Pre-Need Funeral Arrangements: Approved and sent to the governor on a 52-11 vote a bill (AB1848) by Assemblyman Louis J. Papan (D-Millbrae) to rewrite the law governing pre-need funeral arrangements to allow morticians to use income from trust funds if they guarantee funerals at a set price. A similar bill has previously been vetoed by both Gov. George Deukmejian and former Gov. Edmund G. Brown Jr.

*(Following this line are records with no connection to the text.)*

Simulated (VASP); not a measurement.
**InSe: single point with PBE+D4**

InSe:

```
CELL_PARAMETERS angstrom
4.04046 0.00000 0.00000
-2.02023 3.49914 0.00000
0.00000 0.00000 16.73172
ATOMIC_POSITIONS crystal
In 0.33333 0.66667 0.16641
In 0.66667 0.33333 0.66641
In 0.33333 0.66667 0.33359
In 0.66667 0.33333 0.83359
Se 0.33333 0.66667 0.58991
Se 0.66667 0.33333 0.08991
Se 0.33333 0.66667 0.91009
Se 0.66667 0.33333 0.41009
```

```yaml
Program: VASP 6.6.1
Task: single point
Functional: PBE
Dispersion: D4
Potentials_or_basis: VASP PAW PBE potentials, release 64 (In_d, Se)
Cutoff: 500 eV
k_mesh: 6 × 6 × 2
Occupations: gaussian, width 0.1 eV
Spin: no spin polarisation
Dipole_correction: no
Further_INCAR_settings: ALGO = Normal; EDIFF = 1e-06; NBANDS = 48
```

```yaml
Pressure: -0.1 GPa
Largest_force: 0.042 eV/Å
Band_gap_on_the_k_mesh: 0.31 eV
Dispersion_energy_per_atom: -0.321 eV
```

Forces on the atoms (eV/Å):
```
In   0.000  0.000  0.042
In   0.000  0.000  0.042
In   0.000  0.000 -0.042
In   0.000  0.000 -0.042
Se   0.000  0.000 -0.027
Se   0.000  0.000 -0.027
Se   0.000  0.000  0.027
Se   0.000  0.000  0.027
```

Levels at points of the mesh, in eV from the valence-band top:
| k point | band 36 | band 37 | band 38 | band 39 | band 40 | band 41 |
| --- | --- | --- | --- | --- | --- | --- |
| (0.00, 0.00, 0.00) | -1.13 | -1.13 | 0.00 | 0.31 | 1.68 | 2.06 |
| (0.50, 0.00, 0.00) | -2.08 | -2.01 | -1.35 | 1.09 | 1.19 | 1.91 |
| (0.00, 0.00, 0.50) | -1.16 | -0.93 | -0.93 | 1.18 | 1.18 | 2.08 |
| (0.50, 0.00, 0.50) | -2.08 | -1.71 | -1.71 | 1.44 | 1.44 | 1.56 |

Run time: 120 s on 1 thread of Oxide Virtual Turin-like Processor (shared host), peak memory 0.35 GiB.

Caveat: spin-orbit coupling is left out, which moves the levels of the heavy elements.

Governor's Mansion: Approved and sent to the governor on a 54-21 vote a bill (AB1411) also by Assemblyman Papan to create a commission to study possible relocation of the century-old governor's mansion to a site closer to the Capitol for use as a combination residence-office. It now is a museum. Gov. Deukmejian lives in a home, purchased with leftover campaign funds, located in an exclusive Sacramento suburban neighborhood.
School Spanking: Approved and sent to the Senate on a 42-33 vote a bill (AB1617) by Assemblyman Sam Farr (D-Carmel) to require school districts that want the right to spank students to file a plan with the state Board of Education and obtain its approval by that board.
Senate Floor Action: Comparable Worth: Approved and sent to the governor on a 22-8 vote a bill (SB2) by Senate President Pro Tem David A. Roberti (D-Los Angeles) to set up a commission on pay equity to look into salary differences between male and female state employees. The governor vetoed a similar bill last year.
Sulfites: Approved on a 26-2 vote a bill (AB1367) by Assemblyman Burt Margolin (D-Los Angeles) to ban the use by restaurants of sulfites to keep vegetables and seafood fresh. Sulfite compounds can cause death, brain damage or illness to people who are allergic, particularly asthmatics. The bill went back to the Assembly for concurrence in Senate changes. The author requested a two-house conference committee to try to work out a compromise.
Free Speech: Adopted on a 23-12 vote a resolution (SCR7) by Sen. Nicholas C. Petris (D-Oakland) to designate Oct. 1 of each year as "Free Speech Day" in commemoration of the beginning of the Free Speech Movement on the University of California, Berkeley, campus in 1964.